Diane McWhorter

Diane McWhorter

Diane McWhorter, who grew up in Birmingham, Alabama, is a long-time contributor to The New York Times and writes for the Op-Ed page of USA Today. Her articles about race, politics, and culture have appeared in many national publications, including The Washington Post. Her first book, Carry Me Home: Birmingham, Alabama – The Climactic Battle of the Civil Rights Revolution (Simon & Schuster, 2001), won the Pulitzer Prize. A 2013 edition includes a new foreword by the author. She also wrote A Dream of Freedom, a young adult history of the civil rights movement (Scholastic, 2004). In 2013, The University of Alabama’s journalism department is awarding Ms. McWhorter the 2003 Clarence Cason Writing Award. She lives in New York City.

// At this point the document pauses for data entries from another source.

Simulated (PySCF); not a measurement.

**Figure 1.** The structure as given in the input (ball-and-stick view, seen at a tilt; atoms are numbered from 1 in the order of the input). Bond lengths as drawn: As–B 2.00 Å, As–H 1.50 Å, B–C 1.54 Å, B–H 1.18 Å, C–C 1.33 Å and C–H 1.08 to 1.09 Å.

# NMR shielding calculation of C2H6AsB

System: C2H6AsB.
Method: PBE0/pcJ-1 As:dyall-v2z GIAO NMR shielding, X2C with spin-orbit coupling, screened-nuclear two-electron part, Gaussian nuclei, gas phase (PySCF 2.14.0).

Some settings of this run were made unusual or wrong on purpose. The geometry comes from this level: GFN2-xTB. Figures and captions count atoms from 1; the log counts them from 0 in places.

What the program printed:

Weeping clandestinely at To Kill a Mockingbird

Brooke Hill seniors, on whom we all had crushes, chauffeured us downtown to the Melba Theater for a sneak preview of the movie – the official premiere was taking place the following night. At the beginning of the show, we nodded appreciatively when Atticus Finch (Gregory Peck) told his daughter, “Don’t say nigger, Scout,” and we recognized Calpurnia, the family maid, as a dead ringer for the fussy black women of our own kitchens. But soon our minds balked at the racial world of Scout’s South Alabama. For the first time, we came face-to-face with the central racial preoccupation of the southern white psyche, the dynamics that justified and ennobled Our Way of Live: the rape of a white woman by a black man.